I'm working on implementing an LSTM model for an Arabic dataset using BERT feature representations. I've utilized the 'asafaya/bert-base-arabic' model for this purpose:
bert_model = AutoModelForMaskedLM.from_pretrained('asafaya/bert-base-arabic')
Now, I'm facing the challenge of creating an embedding_matrix to be used in the subsequent statement:
`model_LSTM.add(Embedding(vocab_length, embedding_vector_features, weights=[embedding_matrix], input_length=length_long_sentence))
Given that BERT provides contextual embeddings, the feature representation for the same word varies based on context.
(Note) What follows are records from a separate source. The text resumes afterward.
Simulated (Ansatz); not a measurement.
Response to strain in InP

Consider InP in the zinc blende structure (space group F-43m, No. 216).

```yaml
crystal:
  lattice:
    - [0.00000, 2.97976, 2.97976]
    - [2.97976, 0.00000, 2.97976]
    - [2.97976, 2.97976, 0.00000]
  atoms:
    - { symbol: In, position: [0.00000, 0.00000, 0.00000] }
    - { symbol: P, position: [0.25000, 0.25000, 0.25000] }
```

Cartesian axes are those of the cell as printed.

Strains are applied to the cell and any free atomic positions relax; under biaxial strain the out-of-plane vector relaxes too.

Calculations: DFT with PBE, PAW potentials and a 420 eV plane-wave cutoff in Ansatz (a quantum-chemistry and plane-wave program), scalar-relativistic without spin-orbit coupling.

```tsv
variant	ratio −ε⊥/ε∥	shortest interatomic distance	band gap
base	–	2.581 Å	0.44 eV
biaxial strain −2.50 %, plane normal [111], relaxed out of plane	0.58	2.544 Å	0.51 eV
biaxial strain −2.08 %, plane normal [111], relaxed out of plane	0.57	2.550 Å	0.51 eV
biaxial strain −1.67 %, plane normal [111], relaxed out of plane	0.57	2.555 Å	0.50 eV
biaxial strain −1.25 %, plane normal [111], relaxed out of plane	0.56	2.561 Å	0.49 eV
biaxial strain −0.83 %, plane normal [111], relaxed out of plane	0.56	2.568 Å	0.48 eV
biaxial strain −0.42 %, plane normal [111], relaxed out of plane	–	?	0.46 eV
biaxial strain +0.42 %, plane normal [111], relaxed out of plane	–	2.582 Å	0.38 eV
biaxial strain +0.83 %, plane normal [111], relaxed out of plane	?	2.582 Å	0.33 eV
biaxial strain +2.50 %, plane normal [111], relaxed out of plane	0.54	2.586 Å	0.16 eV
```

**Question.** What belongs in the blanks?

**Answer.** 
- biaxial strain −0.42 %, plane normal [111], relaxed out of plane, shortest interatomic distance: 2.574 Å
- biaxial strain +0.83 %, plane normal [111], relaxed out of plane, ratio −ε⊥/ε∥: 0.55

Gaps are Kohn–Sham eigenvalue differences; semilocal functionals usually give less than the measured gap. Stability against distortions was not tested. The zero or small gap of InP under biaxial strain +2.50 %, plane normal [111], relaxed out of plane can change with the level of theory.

I would appreciate any guidance or suggestions on how to effectively create the embedding matrix for this scenario. Thank you!
I tried the following
`def bert_embedding_matrix():
bert = AutoModelForMaskedLM.from_pretrained("asafaya/bert-base-arabic",
output_hidden_states = True,)
bert_embeddings = list(bert.children())[0]
bert_word_embeddings = list(bert_embeddings.children())[0]
mat = bert_word_embeddings.word_embeddings.weight
return mat
embedding_matrix = bert_embedding_matrix()
`
but I have the following error ValueError: Layer embedding_1 weight shape (8155, 300) is not compatible with provided weight shape torch.Size([32000, 768]).